A high school student who was accused of cheating, and consequently given a failing grade on a chemistry test, is suing her school district. The student, now a senior at Lindbergh High School in Renton, Washington, wants the court to order that her grade be changed.
At base, however, the student's mother, Susie, said that the lawsuit is "not about the grade, not about money at all. ... It’s about the accusation of her cheating."
While taking her chemistry final exam in June, the student had raised her hand to ask a question, according to Susie, who requested that The Huffington Post not reveal her last name or her daughter's name. The teacher came over to answer the question and saw a pencil case on the student's desk.
"It was just her standard pencil pouch," her lawyer, Greg McBroom, told HuffPost. The teacher observed some notes in the case and reached down to pick it up. He pulled out the notes, some of which were preparation for the chemistry test, McBroom said.
The student was accused of cheating and was given an F on the exam and a one-day detention. Ultimately, she received a B in the class, McBroom said.
Now the student and her parents are suing the school district in the King County Superior Court, seeking a review the disciplinary process, which included the failed test. Washington state law allows students to ask the trial court to review disciplinary decisions, according to the online Seattle Post-Intelligencer.

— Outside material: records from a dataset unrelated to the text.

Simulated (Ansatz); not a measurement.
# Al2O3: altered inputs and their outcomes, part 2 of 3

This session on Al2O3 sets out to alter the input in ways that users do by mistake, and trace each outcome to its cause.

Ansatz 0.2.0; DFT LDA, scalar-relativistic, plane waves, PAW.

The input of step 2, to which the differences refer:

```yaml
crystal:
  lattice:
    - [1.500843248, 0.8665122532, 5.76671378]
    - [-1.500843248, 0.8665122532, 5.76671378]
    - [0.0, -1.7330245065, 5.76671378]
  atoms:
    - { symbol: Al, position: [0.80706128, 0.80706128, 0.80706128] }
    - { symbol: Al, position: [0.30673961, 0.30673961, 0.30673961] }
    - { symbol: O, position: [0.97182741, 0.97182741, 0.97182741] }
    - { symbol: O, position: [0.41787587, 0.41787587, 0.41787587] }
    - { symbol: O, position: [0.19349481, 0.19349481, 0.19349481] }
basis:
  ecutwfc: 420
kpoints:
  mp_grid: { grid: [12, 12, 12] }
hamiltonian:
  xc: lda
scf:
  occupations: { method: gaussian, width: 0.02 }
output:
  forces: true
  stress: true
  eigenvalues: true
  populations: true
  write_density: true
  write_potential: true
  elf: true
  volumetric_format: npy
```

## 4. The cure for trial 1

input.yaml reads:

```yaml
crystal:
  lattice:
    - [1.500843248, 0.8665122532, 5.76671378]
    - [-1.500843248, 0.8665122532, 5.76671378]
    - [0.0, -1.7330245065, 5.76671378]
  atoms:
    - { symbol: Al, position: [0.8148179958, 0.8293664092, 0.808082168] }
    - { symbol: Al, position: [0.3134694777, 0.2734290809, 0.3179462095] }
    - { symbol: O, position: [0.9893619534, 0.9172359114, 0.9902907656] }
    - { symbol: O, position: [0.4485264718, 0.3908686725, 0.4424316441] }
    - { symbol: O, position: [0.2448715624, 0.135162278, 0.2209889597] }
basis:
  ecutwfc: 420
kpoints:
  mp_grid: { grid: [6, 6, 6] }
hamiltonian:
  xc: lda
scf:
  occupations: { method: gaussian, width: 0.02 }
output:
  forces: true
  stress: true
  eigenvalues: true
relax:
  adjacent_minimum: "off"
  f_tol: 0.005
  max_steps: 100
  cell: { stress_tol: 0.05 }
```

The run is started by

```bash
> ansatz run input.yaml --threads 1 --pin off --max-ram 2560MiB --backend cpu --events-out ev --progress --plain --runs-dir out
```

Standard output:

According to a report from the American Civil Liberties Union of Washington, students can appeal over disciplinary measures like suspensions and expulsions. For instance, Bethel School District v. Fraser, a case that went all the way to the U.S. Supreme Court in 1986, fought a suspension over a lewd speech given at a high school assembly. (The student lost.) The report does not mention suing over individual test or class grades.
McBroom said the goal of the current suit is to have the grade raised. He argued that because the grade was given as part of a disciplinary process, it can properly be altered by a court.
Renton School District spokesman Randy Matheson said, "If a student has a concern about a grade ... she challenges that with the teacher. If the teacher doesn't respond as she would like, she can ask for another review by the principal."
In this case, the student and her parents met with the principal and the teacher. The principal upheld the failing grade on the test, finding that the teacher had enough evidence of cheating.
The student then turned to the school board, "which routinely upholds the administration," according to McBroom. The board reviewed the disciplinary process, Matheson said, and found that the principal had done a proper review and the teacher had presented enough evidence. "The school board didn't rule on the grade at all," Matheson said.
In September, the board formally upheld the failing test grade but ruled that the student need not serve the one-day detention and removed that punishment from her record. McBroom called the split decision "very strange."
Matheson, however, said that it "would be quite a precedent" if grades could be changed through trials. "I’m fairly certain what the parents are concerned with is that this is going to impede the student’s ability to get into her college of choice," he said. But colleges would likely not see that she had been accused of cheating, he added, because admissions officers are only sent a student's academic record.
Other than this incident, she has been "a model student," according to McBroom. Susie said that her daughter had "not even a detention of any sort or anything through her whole career. She loves school, absolutely loves school."
Matheson said a Superior Court judge was set to hear the case next April, though McBroom said he is trying to reschedule the hearing for this calendar year.
"It’s her reputation, and it speaks to her character," Susie said. "For your child to feel that strongly and want to stand up for herself, I have to support it. If there ever was a shadow of doubt in my mind, I wouldn’t be supporting her at all."